I attended yesterday a conference by Alan Cohen, Cisco’s Vice President of Enterprise and Mid-Market Solutions. He tried to explain why Cisco is investing so much, at the same time, on Enterprise 2.0 products (WebEx and Jabber), social networks (Five Across, Tribe.net) and online video (The Flip). Basically, Cisco thinks that face to face communication is so much better than written one that there is going to be an avalanche of video in the corporate world. In fact, telepresence is currently Cisco’s main product.

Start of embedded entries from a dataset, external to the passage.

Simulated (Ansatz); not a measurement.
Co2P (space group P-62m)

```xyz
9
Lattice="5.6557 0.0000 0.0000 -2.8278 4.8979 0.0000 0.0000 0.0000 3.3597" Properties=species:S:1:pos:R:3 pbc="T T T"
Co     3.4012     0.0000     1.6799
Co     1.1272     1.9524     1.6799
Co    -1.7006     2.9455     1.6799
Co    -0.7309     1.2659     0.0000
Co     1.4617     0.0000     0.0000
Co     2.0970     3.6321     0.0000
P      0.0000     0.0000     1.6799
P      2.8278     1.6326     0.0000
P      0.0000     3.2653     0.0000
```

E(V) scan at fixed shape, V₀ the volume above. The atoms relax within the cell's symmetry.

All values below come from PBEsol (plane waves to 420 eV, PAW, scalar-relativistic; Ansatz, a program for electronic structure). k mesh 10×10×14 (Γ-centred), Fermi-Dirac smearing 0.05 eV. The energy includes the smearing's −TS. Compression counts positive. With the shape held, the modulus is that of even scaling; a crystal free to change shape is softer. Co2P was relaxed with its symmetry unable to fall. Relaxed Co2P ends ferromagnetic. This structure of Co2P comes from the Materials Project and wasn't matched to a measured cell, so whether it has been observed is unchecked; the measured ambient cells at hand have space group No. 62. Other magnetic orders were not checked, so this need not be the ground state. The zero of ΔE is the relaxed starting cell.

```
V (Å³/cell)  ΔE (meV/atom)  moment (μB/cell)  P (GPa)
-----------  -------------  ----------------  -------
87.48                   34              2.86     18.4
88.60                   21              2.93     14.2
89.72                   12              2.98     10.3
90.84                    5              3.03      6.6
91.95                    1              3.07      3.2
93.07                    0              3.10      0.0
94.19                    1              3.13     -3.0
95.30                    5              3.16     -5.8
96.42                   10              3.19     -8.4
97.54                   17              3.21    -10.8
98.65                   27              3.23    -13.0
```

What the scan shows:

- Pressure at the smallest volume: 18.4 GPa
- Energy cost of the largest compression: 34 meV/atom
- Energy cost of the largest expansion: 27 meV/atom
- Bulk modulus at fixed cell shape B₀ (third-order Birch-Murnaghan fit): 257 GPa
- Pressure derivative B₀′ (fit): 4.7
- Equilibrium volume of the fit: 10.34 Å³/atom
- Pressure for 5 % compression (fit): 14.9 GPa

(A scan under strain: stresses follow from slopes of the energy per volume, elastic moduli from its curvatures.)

These are the most interesting things I quoted Cohen saying:
– Companies are going thru a big consumerisation of their IT. This means that employees don’t like to use corporate tools but more simple ones like Facebook. This is why he thinks that single repository approaches (what Microsoft does with Sharepoint) will fail.
– The changing nature of work is changing more now than any period of time since the first wave of the internet.
– People are going to play a bigger role in IT. He even talked about “an ERP por people”.
– Email is getting too hard to use. He first admitted not using email any more, though later nuanced that. In any case, everybody agrees that email is not the best collaboration tool, so he expects that in the future we will have messages being delivered to everybody’s workspace depending on certain likes. He called this dynamic notification and opposed it to search. In fact, he expects more from tags than from search, which is hard to agree on. I believe much more on karma systems than on tag ones.
– Bringing these apps. and business processes into the network drive provides the potential for enormous customer innovation and shareholder value
– We are going thru a transition from a world in which content was disconnected (it might me in my head or on my hard disk) to one in which content is connected.
– We are also going thru a very cultural change from private to accessible and from siloed things to open ones.
This video of Mr. Cohen is not from this conference but is much related:
Besides, I advise you to read Mike Gotta’s critics on Cisco’s policy towards Enterprise 2.0. Basically, what Gotta says is: stop speaking and do more. In fact, none of its collaboration products are so far able to compete with IBM and Microsoft’s products.